Alternatively, you could start future-proofing today. In some personal pages, I've started using rounded corners by using all three properties: the soon-to-be "official" one, the Mozilla-specific one, and the WebKit-specific one. This method works perfectly for Firefox, Camino, and nightly WebKits and for older browsers downgrades nicely to plain corners:

.roundbox {
-moz-border-radius: 1em;
-khtml-border-radius: 1em;
border-radius: 1em;
}

Wyatt
2006-07-13, 16:45
Do I remember correctly that there was a way to set each specific corner as well? I really only need to set two in each div (although I could just do the holder div).

Brad
2006-07-13, 16:58
See here:

http://www.w3.org/TR/2005/WD-css3-background-20050216/#the-border-radius

You can use border-top-right-radius, border-bottom-right-radius, border-bottom-left-radius, border-top-left-radius, and border-radius (all).

For Moz and WebKit, just prepend the "-moz-" and "-khtml-" prefixes.

Kraetos
2006-07-13, 18:04
Yeah, I know. I think I will just wait. Actually, some browsers support it now, but it's different in different browsers (webkit and firefox/mozilla handle it with different syntax). For now, I'm pretty happy with what I've come up with. I may just go ahead and do it for the browsers that do support it.

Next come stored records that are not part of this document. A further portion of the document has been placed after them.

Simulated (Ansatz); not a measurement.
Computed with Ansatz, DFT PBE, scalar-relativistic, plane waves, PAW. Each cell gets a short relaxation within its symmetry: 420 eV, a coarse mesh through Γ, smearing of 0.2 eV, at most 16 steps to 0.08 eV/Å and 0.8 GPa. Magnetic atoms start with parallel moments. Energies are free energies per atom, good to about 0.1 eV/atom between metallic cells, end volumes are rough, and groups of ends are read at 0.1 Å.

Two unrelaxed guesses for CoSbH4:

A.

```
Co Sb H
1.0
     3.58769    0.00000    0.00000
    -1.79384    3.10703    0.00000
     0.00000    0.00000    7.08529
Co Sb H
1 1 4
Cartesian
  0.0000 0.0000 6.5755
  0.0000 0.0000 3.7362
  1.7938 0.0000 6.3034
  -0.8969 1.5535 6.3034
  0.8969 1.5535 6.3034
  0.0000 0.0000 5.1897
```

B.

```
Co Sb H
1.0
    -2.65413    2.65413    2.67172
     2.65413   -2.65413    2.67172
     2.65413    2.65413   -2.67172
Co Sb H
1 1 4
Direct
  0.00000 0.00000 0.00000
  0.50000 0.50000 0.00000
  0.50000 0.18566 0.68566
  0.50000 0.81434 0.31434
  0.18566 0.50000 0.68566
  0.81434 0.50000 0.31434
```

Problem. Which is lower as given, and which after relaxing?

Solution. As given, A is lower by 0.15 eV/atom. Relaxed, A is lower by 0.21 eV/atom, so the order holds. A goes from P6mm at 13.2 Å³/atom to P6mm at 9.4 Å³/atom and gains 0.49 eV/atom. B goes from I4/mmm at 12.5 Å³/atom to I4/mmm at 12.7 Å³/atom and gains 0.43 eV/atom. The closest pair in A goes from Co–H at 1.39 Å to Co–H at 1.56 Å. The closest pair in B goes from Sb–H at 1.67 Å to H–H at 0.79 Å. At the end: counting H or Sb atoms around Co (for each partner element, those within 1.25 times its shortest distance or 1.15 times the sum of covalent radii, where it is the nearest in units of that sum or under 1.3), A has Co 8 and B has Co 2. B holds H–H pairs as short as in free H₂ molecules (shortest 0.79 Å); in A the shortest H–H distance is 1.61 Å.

Alternatively, you could start future-proofing today. In some personal pages, I've started using rounded corners by using all three properties: the soon-to-be "official" one, the Mozilla-specific one, and the WebKit-specific one. This method works perfectly for Firefox, Camino, and nightly WebKits and for older browsers downgrades nicely to plain corners:

.roundbox {
-moz-border-radius: 1em;
-khtml-border-radius: 1em;
border-radius: 1em;
}

Okay, officially confused. The syntax looks the same except for the layout engine prefix. So why do you need to specify the browser before the syntax at all? The syntax looks the same to me. Why wouldn't this:


.roundbox {
border-radius: 1em;
}

work on both WebKit and Mozilla?

Brad
2006-07-13, 18:06
Okay, officially confused. The syntax looks the same except for the layout engine prefix. So why do you need to specify the browser before the syntax at all? The syntax looks the same to me. Why wouldn't this:


.roundbox {
border-radius: 1em;
}

work on both WebKit and Mozilla?
Because it's not an official spec yet.

Unofficial specs are created by browser-makers to be browser-specific like that. Mozilla has its own set of properties that don't work in other browsers, just as WebKit and Safari have sets of properties that don't work in other browsers.

For example, when Safari (official version) sees -moz-border-radius, -khtml-border-radius, or border-radius, it doesn't know what to do with them and they are all ignored, giving you regular square corners. However, WebKit is coded to recognize -khtml-border-radius and format corners accordingly.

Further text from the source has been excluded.